So, if you run your business out of your home, your standard home hazard insurance may not cover your business at all. Typically, the coverage applies to the house and related home structures such as a garage or a shed. Your business assets are not covered by it. This is where commercial hazard insurance can help you.
You can pair this with your standard BOP as well as general liability insurance and commercial property insurance. This coverage will secure your business and your equipment depending on your needs if you sustain damages from any covered perils.
Note: Many states don’t require businesses to have hazard insurance, but it is still good to have this coverage to protect your assets in times of peril.
To Sum Up…
Knowing the difference between hazards and perils will help you understand the situations in which your insurance policy has your back. By educating yourself on what elements and circumstances pose risk to your assets will help you make sound decisions about the coverage options you need.

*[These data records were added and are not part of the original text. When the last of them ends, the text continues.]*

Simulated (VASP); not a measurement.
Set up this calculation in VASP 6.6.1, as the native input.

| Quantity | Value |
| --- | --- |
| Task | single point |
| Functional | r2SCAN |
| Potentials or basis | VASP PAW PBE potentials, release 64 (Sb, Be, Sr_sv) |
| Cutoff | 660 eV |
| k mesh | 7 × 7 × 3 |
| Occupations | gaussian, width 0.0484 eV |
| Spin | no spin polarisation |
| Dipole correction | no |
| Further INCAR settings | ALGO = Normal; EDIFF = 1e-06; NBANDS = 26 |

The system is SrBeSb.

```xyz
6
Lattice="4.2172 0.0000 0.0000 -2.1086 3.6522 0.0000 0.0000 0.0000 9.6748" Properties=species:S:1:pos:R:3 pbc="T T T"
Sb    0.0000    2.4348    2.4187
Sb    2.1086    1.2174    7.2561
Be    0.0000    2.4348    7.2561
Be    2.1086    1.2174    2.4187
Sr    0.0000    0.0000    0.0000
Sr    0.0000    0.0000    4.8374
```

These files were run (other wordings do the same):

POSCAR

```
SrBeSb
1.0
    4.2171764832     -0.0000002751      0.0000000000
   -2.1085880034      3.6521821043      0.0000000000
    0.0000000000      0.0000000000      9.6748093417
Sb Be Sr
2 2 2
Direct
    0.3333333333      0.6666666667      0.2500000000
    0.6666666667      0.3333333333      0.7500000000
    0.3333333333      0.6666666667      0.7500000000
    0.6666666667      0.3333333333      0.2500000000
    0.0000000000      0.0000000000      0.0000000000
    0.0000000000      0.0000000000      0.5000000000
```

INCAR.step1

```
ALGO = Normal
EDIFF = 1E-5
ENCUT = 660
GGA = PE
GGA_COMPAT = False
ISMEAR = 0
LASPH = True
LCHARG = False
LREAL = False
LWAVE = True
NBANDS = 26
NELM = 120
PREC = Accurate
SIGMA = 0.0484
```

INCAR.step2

A reliable home hazard insurance policy for your home and business will keep you secure if you are based in areas prone to a multitude of covered perils. Make sure to compare multiple insurance providers and take your requirements into account while selecting a coverage option.
Always opt for a tailormade insurance coverage that best suits your needs. Many insurance agents are glad to help you in any way possible so openly communicate with them and find what works for you best.
Did you find this blog helpful? Feel free to let us know your thoughts in the comments below.
Do not hesitate to reach out to us if you have any questions regarding the insurance industry.
Why are hazards and perils not called by the same name as risk?
Insurance professionals use the term peril to associate the cause of loss. And they use the term hazard to identify the condition that cause or increase perils. While these can be understood as risk, they cannot be termed as risk since the term ‘risk’ in itself is defined as an unplanned event that causes financial loss.
To put it simply, a risk is a possibility of a loss. A peril is the cause of a loss. A hazard is a condition that increases the possibility of a loss.
Is hazard insurance the same as renters insurance?
No, it isn’t. Hazard insurance is part of homeowners insurance and it is for those who own a home or an apartment. This insurance covers the residential structure and personal belongings from potential financial loss due to disasters.
Renters insurance is for tenants who rent out a property for living or business purposes. This policy covers the damage to or the theft of the renter’s personal property. It doesn’t cover the damage to the rented property.